The tech giant has repeatedly said that it doesn’t use third-party sellers’ data to make and sell its own products. The company previously told a House Antitrust Subcommittee (pdf) it doesn’t use information from third-party sellers to develop its own products, but it does use aggregate-level data.
Hawley pointed out in his letter that the use of aggregate-level data can be detrimental to competition, saying that “aggregate data can still enable Amazon to create or solidify monopoly power.”
“Using aggregate data just means that, when Amazon uses data to create copycat products, it harms multiple small businesses instead of just one,” the senator wrote.
An Amazon spokesperson told The Epoch Times in an emailed statement that it strictly prohibits “employees from using non-public, seller-specific data to determine which private label products to launch.

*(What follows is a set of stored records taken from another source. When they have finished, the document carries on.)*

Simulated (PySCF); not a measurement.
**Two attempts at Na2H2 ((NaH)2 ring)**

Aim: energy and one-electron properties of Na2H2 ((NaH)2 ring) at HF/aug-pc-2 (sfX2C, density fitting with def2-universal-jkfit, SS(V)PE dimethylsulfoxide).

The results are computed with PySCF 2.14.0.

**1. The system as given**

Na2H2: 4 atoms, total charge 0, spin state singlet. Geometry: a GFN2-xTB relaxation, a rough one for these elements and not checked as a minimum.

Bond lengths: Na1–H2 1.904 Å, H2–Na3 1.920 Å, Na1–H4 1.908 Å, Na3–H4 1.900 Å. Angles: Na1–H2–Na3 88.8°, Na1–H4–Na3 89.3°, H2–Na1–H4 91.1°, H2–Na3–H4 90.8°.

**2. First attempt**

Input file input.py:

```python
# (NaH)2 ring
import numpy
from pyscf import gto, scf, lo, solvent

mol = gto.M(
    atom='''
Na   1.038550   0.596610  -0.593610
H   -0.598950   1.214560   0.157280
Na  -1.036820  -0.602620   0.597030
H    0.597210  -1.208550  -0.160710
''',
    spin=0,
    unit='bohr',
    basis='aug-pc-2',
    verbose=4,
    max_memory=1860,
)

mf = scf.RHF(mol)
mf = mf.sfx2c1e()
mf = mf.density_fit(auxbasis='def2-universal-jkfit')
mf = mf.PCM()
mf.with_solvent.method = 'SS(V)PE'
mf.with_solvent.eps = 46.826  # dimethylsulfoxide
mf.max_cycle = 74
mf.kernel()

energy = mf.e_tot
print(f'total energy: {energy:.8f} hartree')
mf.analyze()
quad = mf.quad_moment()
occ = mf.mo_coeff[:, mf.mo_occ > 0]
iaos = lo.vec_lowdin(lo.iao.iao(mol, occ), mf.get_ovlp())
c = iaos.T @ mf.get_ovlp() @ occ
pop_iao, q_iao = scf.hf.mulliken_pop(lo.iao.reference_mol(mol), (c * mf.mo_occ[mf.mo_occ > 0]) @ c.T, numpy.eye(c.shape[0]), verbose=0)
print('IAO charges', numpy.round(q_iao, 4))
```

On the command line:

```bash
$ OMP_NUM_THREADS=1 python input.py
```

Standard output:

“While we don’t believe these claims made by the Wall Street Journal are accurate, we take these allegations very seriously and have launched an internal investigation,” the spokesperson said.
Hawley is the latest lawmaker to raise concerns about the claims made in the news report. House Judiciary Committee Chairman Jerrold Nadler (D-N.Y.) and Antitrust Subcommittee Chairman David N. Cicilline (D-R.I.) also made similar comments last week.
“If true, this report raises deep concerns about Amazon’s apparent lack of candor before the Committee regarding an issue that is central to our investigation,” Nadler said in the statement.
“At best, Amazon’s witness appears to have misrepresented key aspects of Amazon’s business practices while omitting important details in response to pointed questioning. At worst, the witness Amazon sent to speak on its behalf may have lied to Congress,” Cicilline said.
A Justice Department spokesperson told The Epoch Times the department has received the letter and is reviewing it.